Progas Energy Ltd v The Islamic Republic of Pakistan (Rev 1) [2018] EWHC 209
The underlying arbitration between Progas and Pakistan was conducted under the UNICTRAL rules. The tribunal issued an award finding against the claimants on causation grounds. It also found against the claimant on numerous other grounds as well. Costs were awarded in the defendant’s favour in the amount of c £8m. The claimant then alleged s68 serious irregularity and issued fresh proceedings in the English Court. The defendant sought security for costs of the s68 proceedings and an order that monies should be paid into Court in respect of the costs of the arbitration. The claimant was funded in the arbitration and in the s68 application by a subdisiary of Burford. Although Burford had contracted with the claimant not to accept any responsibility for the adverse costs, it subsequently wrote a letter to the Court saying that costs up to a maximum of £482,029.19 would be paid (these being the costs of the s68 application) if necessary. The Court found that this letter was not a letter that was legally enforceable by the defendant and was not an undertaking to the Court to meet the costs. The Court held that it was “no answer for a claimant facing an application for security for costs to point to an ability on the part of the defendant to make a different application (under section 51) against a different party (a funder - in this case, Burford)”. The effect of the letter was to lead the Court to question that if Burford was willing to meet an adverse costs order, why could it not put the claimant into the position where they could provide security to the defendant? As a result, the Court was in no doubt that the correct course was to require the claimant to provide security of £400k. As the Court pithily observed “Burford is in the business of providing litigation finance and, as such, ought not to find it overly difficult to furnish the Claimants with the necessary security to enable them, in turn, to comply with an order for security for costs made against the Claimants”.

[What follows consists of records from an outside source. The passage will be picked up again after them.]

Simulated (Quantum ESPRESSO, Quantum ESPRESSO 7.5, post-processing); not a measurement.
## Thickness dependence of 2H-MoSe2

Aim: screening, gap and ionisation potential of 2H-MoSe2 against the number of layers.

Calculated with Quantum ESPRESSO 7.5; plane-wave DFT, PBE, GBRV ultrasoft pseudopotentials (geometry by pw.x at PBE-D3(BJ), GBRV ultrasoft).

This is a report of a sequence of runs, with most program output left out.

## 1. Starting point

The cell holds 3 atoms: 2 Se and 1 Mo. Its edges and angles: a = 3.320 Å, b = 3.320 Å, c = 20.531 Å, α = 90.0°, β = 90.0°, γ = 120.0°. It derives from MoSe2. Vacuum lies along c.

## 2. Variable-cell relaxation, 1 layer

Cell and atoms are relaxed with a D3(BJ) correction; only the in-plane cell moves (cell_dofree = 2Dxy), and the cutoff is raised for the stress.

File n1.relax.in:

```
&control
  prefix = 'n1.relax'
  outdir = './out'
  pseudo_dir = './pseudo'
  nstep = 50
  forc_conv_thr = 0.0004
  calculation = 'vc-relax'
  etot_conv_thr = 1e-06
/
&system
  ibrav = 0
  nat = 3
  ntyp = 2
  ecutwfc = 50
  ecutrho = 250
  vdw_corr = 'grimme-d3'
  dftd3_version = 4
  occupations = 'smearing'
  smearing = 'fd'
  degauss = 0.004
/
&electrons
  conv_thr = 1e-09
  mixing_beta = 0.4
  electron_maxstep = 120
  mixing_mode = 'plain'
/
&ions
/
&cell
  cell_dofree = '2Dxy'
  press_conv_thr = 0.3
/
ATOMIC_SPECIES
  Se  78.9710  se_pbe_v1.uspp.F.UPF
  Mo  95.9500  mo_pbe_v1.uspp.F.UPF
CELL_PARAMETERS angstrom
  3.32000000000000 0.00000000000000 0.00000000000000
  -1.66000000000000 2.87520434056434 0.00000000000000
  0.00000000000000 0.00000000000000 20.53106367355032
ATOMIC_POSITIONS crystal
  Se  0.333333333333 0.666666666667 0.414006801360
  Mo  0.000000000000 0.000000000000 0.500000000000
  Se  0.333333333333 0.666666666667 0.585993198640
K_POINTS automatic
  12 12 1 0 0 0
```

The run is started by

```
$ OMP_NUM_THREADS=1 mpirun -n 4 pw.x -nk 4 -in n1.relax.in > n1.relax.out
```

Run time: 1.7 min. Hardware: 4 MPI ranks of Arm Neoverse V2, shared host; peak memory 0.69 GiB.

The more concerning application was the one concerning the costs of the underlying arbitration. Burford had not written a letter in respect of these. The defendant’s primary challenge was to the funder – the funder ought to be regarded as "the real party" and, as such, as a party which is now seeking to take advantage of the Court's power to review arbitration awards for its own benefit, whilst at the same time not having to pay the costs of the arbitration. The argument was that if the Claimants (and the funder) wished to have 'a further go' at realising commercial benefit from the arbitration, then, it was only reasonable that they should first secure the costs which they have to date caused the Defendant to incur. The Court declined to order the security but the case stands as an example of just how aggressive defendants can become once they appreciate that a commercial funder is on the scene. Whilst it is tempting to have sympathy with the Court’s somewhat simplistic approach as to the ability for a funder simply to write a cheque for the amount of the security, it does not actually reflect the practical reality for funder and claimant if it alters the risk profile of the investment in a material way. It is why it is essential from the outset of a case to consider the implications of a security for costs application, and to price it in to the deal up front. Any late surprise on security when the case is far along is not going to be a happy situation for anyone. The tensions that could arise could do real damage to the piece of litigation, and therefore the funder’s investment.